[dns-operations] CloudShield advices against dDoS
jtk at cymru.com
Mon Feb 25 15:38:08 UTC 2013
On Wed, 20 Feb 2013 17:46:51 +0100
Stephane Bortzmeyer <bortzmeyer at nic.fr> wrote:
> My first reaction was "These solutions are incredibly stupid" and my
> second one "But let's check among the experts at the dns-operations ML
> before trolling".
In addition to what I saw others respond with...
It seems to me this is written with very limited experience outside of
corporate environments, where the solution there is often to simply
block everything not strictly prohibited. Even there, sometimes that
is bad advice.
To wit, suggestion #1 is to block query types you know you do not have
answers for. On the face, this may seem sensible and in some
dire, but probably limited scenarios maybe it even helps. To do so
typically requires some sort of DPI device in front of the DNS server,
a solution often not readily available.
This suggestion also hurts a legitimate resolver. A resolver receiving
an NXDOMAIN is going to perform much better than one that has to incur
the timeout for an unresponsive query. This solution forces all
resolvers, who happen to ask for something they can't possibly know
doesn't exist until they actually ask, to maintain additional query
state. It could be annoying if one DNS operator implemented this
suggestion, it would probably be very detrimental and require resolver
changes if everyone applied this advice.
The second part of suggestion #1, which should probably be a separate
suggestion, seems equally naive, short sighted and annoying as the
first. Strangely the author refers to 'NXDOMAIN type query', but
notwithstanding perhaps some mild confusion in the lead up to the
proposed solution, many types are not A or AAAA, so this is of limited
value with other query types. The spoofed DDoS attacks, very
often the kind we care about, aren't going to get these answers so this
won't reduce the attack at all. In fact, it makes the response
slightly larger by including an answer section. That doesn't seem very
helpful. Further still, legitimate resolvers would likely have cached
the NXDOMAIN for at least 5 minutes anyway.

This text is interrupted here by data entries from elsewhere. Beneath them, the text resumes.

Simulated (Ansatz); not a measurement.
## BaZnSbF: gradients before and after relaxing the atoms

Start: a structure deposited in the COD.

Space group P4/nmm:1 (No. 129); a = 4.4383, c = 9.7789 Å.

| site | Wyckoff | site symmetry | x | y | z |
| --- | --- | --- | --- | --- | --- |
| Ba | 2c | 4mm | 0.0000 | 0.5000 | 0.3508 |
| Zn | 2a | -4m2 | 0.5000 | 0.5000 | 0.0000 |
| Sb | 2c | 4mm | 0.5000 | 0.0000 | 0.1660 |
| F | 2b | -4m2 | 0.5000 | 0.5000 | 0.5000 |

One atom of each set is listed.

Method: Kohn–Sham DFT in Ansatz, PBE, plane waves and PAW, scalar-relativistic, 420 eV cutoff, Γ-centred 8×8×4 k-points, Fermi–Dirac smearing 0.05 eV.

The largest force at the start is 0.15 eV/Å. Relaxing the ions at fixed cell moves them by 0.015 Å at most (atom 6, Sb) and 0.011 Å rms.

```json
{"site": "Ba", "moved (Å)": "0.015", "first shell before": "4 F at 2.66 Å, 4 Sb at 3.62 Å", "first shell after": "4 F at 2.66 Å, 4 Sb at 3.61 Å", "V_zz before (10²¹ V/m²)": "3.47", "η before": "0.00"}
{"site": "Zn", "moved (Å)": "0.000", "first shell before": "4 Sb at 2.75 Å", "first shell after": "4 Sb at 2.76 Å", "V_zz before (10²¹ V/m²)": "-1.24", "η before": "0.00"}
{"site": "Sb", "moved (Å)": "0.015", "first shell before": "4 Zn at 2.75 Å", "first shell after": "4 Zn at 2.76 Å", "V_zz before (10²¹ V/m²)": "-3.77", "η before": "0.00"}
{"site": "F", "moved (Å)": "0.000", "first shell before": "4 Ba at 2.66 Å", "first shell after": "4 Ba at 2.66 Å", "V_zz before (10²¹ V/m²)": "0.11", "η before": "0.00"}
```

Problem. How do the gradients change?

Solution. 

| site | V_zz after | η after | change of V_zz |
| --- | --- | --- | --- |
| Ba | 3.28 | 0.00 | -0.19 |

In suggestion #2, a clue that this advice is written from a very
particular perspective is the notion of a 'DNS server pool'. That
sounds like corporate network speak for a handful of DNS servers behind
a physical load balancing device. The rate limiting advice is fairly
generic, there doesn't seem to be any awareness of RRL or other
TCP-based switchover, plus no recognition that many flooding attacks
will simply overwhelm available capacity, making rate limiting at the
edge of little use.
Suggestion #3 is essentially #2 with the added stipulation of
monitoring and rate limiting per source prefix.